Sunday, April 10, 2011

the rollins waffle

Ah, yes, right when I think there is no real fun left in the emergents, I have only to stroll over to Peter Rollins' spot on the net, and my faith in humanity is indeed damaged again.

Do you “really” believe, or really believe? (with some thoughts on Rob Bell)

Let us take each of these in turn. Firstly our modern reflexive self-awareness hides the fact that such an “enlightened” mode of suspicion was not so much missing from the past, but unnecessary for it. It is only with the development of a technological discourse that we needed to introduce brackets into our cultural, political and religious claims. One of the side effects of this development was a fundamental change in how we understood the beliefs of the ancients. Because the techological discourse is ubiquitous to us we end up viewing our ancestors as operating with a type of proto-technological language that would have actually been totally foreign to them (this kind of reading is rife in the work of people like Dawkins, Hitchens and Harris as well as Christian apologists).
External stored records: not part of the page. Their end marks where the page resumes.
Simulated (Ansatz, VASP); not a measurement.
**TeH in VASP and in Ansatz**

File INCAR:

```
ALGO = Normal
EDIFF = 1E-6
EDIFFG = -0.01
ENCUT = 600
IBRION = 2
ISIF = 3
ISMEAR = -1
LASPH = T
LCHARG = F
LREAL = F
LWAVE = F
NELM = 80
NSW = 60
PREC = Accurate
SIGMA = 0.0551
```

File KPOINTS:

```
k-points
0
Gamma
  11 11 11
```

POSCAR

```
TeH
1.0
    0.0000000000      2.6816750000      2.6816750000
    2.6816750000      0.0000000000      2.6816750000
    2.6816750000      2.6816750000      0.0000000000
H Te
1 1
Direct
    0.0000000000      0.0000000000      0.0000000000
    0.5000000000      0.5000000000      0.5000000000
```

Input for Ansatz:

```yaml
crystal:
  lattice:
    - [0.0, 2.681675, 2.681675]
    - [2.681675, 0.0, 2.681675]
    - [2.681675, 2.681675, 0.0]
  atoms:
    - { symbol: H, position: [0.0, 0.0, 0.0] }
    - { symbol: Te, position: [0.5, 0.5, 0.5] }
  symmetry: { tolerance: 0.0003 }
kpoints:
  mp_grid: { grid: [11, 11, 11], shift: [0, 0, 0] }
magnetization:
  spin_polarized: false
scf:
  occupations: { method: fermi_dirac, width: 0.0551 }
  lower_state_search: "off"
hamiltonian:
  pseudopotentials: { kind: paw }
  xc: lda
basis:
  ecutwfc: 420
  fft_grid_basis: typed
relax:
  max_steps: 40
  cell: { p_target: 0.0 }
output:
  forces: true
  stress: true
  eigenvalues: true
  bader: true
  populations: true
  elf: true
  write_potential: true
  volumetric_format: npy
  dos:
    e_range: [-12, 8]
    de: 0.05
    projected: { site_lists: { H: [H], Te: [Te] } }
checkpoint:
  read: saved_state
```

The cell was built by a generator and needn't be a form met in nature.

He starts by making use of a Norse myth of creation. His point here seems to be that people long ago didn't care about the truth of their beliefs, it wasn't important to them. So, for example, if the ancients believed that the world was created through some hanky-panky among the gods, or the demiurges of the gnostics, or that God created the world in six days and on the seventh rested, the important thing isn't whether any of those things happened or not, because those people long ago didn't really believe them to have happened.

Secondly, our contemporary need to distance ourselves from what we believe (so as to avoid the reduction of our beliefs to the level of some technological discourse) can lead to a distancing from the power and truth of the story. We end up trying to untangle a knot that is a necessary part of such beliefs, a knot that cannot be undone without the loss of the truth itself. When the knot is untied one is left with nothing but a metaphor or an archaic proto-scientific proposition rather than with the transformative truth of the story.

Ah, here we go! That important thing isn't the story itself, but the story inside or above or beyond the story! To put another way, the important thing isn't what the ancients said or what they believed or didn't believe, but what we today can make of their stories. It's simply uncouth to say that the Norse creation story is a myth, something made up, and that we should teach them the truth of how the world was created. We should, instead, let them keep on believing their fables, seeing as they mean so much to them.

Finally, when one takes a story that is deeply true to people and place brackets around it the effect can be so unpleasant to the supposedly naive believers that they end up going in the opposite direction and claiming a direct literalism (actually becoming naive believers). Here their very attempt to protect the power of the belief in question results in them losing it.

Yeah, because believing in something too strongly means you're not really believing in it at all.

(Why am I reminded of the Spice Girls' song, "Too much of something is not enough..."? And, yes, I'm as disturbed by that as you are.)

In this reading we can see that the predominant form of fundamentalism today arises as a direct result of this contemporary act of bracketing. For with the introduction of brackets and caveats to theology the unintended result is the rise of a group who attempt to protect the belief through the assertion of literalism. No matter who wins the main casualty is, of course, the power and truth of the belief in question.

And the casual slap at those who believe the Bible to be God's literal word. Oh, yes, Mr. Rollins is so superior, that he can condescend to let those little literalists keep their little beliefs, aren't they so cute.

There is not space here to discuss the way out of this impasse, however we might want to see Rob Bell as someone who is courageously offering a way forward with his new book Love Wins. Rob understands the knot that exists in belief and attempts to remain true to it in both the style of his communication and the content. He is however under constant pressure at the moment to ‘clarify’ his position (meaning to rob it of its truth). Hopefully his talent and insight will enable him to avoid what people on both sides (liberal and conservative) seek.

So, actually stating what you believe meaning robbing the belief of its truth?

Welcome to the mumbo-jumbo world of postmodernism, where clarity is the greatest of sins.